With the Lower House approval this week of the bill to amend the law against organized crime — which penalizes the acts of plotting and preparing for crimes without actually carrying them out, it is all the more important for political parties, lawmakers and individual citizens to stop and think about concrete concerns raised about the basic points of the legislation and consider whether it is indeed necessary. In this connection, a letter to Prime Minister Shinzo Abe by Joseph Cannataci, United Nations special rapporteur on the right to privacy, should serve as a timely and meaningful warning to all parties concerned.

The Abe administration protested the letter, saying Japan needs to pass the legislation to join a 2000 U.N. treaty aimed at fighting cross-border organized crimes and denied the risk that its provisions would be arbitrarily enforced. Still, it should humbly address the concerns expressed by Cannataci — that the bill, “also known as the ‘anti-conspiracy bill’ … due to its broad scope may, if adopted into law, lead to undue restrictions on the right to privacy and freedom of expression.”

Although the government says that the primary purpose of the legislation is to prevent terrorism and organized crimes, its scope is so broad that it could cover crimes that do not seem directly related to terrorism, as Cannataci points out. Among the 277 types of crime covered by the bill are theft of forestry products in reserved forest (the Forest Law); exporting without permission and destruction of important cultural properties (the Cultural Properties Preservation Law) and violations of copyrights (the Copyright Law).

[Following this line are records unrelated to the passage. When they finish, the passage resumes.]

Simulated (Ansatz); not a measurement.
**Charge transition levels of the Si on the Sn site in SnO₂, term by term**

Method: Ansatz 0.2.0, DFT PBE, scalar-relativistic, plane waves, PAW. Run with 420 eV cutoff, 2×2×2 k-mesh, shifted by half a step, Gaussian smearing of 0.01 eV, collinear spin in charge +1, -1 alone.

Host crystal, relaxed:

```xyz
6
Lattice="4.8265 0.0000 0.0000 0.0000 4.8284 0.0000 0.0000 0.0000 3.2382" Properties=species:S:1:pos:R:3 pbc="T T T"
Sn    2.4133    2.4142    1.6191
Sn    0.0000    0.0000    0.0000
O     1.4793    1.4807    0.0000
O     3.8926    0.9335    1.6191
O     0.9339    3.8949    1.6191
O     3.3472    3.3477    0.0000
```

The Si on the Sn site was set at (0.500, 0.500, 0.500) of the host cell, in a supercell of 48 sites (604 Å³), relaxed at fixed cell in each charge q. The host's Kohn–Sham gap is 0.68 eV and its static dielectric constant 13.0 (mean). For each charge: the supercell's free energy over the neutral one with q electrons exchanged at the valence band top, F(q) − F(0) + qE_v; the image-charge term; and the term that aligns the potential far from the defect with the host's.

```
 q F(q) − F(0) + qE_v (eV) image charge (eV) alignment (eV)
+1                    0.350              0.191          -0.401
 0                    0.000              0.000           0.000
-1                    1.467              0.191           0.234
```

The government argues that the legislation, aimed against organizations such as crime syndicates, in principle will not target “ordinary people.” It also denies the risk of abuse by investigation authorities since the legislation requires both “planning” and “preparatory actions” for a crime to trigger investigations. But as Cannataci points out, “the definition of what an ‘organized criminal group’ is vague and not clearly limited to terrorist organizations.” This ambiguity enables the government to contend that the police can start investigations against groups of people that are not crime organizations, which could include labor unions, citizens’ groups and political parties, if the investigators determine that the purpose of their activities has turned criminal. The decision that the character of these groups has changed is believed to rest with the police, and to make a judgment on the nature of such groups’ activities, investigators will need to keep them under constant surveillance that could infringe on their rights to privacy.

Cannataci’s argument that “there is no sufficient clarification on the specific definition of ‘plan’ and ‘preparatory actions’ (which is) too vague to clarify the scope of the proscribed conducts” is a valid point. Examples cited as “preparatory actions” include procuring funds and materials, and preliminary inspection of prospective crime sites. For example, it will be difficult for the police to determine whether a person is withdrawing money from a bank account for private purposes or for criminal purposes. This provision could further increase the temptation by police to intrude on people’s privacy to find out what they are thinking and doing.

Among the list of crimes targeted in the legislation is organized obstruction of business by force, which could increase the possibility of a broad range of groups of people under police surveillance, since an action aimed at halting the construction of unwanted facilities, including a military base, could constitute a crime.

An example cited by lawyers opposing the legislation is enlightening about the danger it poses to the legitimate activities of ordinary citizens: Two citizens talk about a plan to carry out a sit-in in front of the gate of a U.S. military base construction site. One of them buys a mat for the sit-in, but the sit-in is canceled because a typhoon is coming. Although the two do not commit the crime of organizational obstruction of business by force, they could be arrested on suspicion that they planned and prepared for the act. The inclusion of the crime in the legislation can pave the way for police abuse of it as a legal tool to intimidate citizens’ groups by arresting their members.

Japan already has legal provisions to penalize persons who engaged in preparations for a range of grave crimes such as murder, treason, arson, burglary, kidnapping and forgery of money. If the government indeed is seeking to tighten measures to prevent terrorism and organized crimes, these provisions can be tightened and expanded. The ruling coalition should once again weigh the concern that people’s basic rights can be threatened by the proposed legislation.